TV Favorites Take Home Gold at 65th Emmy Awards

The Primetime Emmy Awards came and went without much flare but with plenty of heart. Funnyman Neil Patrick Harris hosted the most prestigious television award show and did so admirably. As television has become a larger medium for high quality and artistic programming, the Emmy Awards have improved significantly.

By the end of the night there were no unprecedented sweeps or shocking surprises other than maybe the biggest winner, “Behind the Candelabra,” which took home 11 statues that night. Neil Patrick Harris was charming and showed off his underrated singing and dancing ability, which was more than engaging.

On the comedy front, Merrit Wever won her first Emmy for her supporting role in the Showtime series “Nurse Jackie.” The unrelenting wit of “30 Rock” saw writers Tina Fey and Tracey Wigfield nab an Emmy, although, acting-wise, Tony Hale and Julia Louis-Dreyfus of the dry HBO series “Veep” were praised for their performances. Beloved Jim Parsons also managed to win an Emmy for his role as America’s favorite nerd, Sheldon Cooper in “The Big Bang Theory.” Unsurprisingly, the critically acclaimed “Modern Family” won gold for both directing and overall best comedy series for the fourth year in a row. Not to mention Stephen Colbert’s namesake “Colbert Report” won both Best Variety Series and Best Writing for a Variety Series.

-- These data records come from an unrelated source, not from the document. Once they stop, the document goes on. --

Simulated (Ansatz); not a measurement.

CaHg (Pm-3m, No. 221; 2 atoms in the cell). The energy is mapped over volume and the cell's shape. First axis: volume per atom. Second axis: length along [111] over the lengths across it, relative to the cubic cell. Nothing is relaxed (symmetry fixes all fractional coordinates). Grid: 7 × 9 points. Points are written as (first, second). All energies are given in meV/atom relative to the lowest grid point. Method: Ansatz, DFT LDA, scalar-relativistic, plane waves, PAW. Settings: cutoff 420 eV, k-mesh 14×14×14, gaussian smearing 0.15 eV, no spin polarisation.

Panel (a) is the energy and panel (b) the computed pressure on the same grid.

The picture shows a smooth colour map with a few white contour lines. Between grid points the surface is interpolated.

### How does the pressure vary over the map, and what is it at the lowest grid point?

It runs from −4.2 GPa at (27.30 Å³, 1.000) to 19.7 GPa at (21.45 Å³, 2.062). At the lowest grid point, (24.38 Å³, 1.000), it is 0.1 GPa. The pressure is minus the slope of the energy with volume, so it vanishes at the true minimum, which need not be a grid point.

During his acceptance speech; “Modern Family” creator Steve Levitan said, “Thanks to the bullies, to the popular kids, to the gym teachers who taunted us, who rejected us and made fun of the way we ran. Without you, we would never have gone into comedy.”

The most sought after and hotly contested part of the award show is, of course, the brilliant television dramas. The heavily nominated “Breaking Bad” took home two well-deserved statues; one for Anna Gun in her supporting role as Skyler White and one for best drama series, capping off what many would say to be the best show ever to air on television as its last episode nears.

However, plenty of other dramas had their share of Emmys  “Homeland,” “Boardwalk Empire,” “The Newsroom” and “House of Cards” were all winners. “Homeland” was first in writing and acting (Claire Danes) while the Netflix original series “House of Cards” gained director David Fincher a nod for best directing. Boardwalk Empire’s Bobby Cannavale won an Emmy for Best Actor in a Supporting Role and Jeff Daniels of “The Newsroom” took home the coveted Emmy gold for Best Actor in a Drama Series.

The powerhouse of the show was easily “Behind the Candelabra,” the TV movie that followed the life of Liberace (Michael Douglas) and his young lover Scott Thorson (Matt Damon). It took home prizes for Best Director (Steven Soderbergh), Best Actor (Michael Douglas), as well as Best Overall Miniseries or TV Movie. The accolades did not stop there as the film stunningly won eight other Creative Arts Emmys.

While the awards are the most important part of the show, the tributes for television’s fallen angels were heartfelt and meaningful. James Gandolfini, Cory Monteith, Gary David Goldberg, Jonathan Winters and Jean Stapleton received special notice by close friends giving teary-eyed memorials.

“You all knew James Gandolfini the actor, I was lucky enough to know Jim the man. It’s Jim the man I will miss most of all” said former co-star Edie Falco.

The 65th Primetime Emmys has left television enthusiasts wanting and expecting more out of the relatively young art with all of its potential. More than ever, the award show like this proves that there is a glowing future for television both as entertainment and as fine art.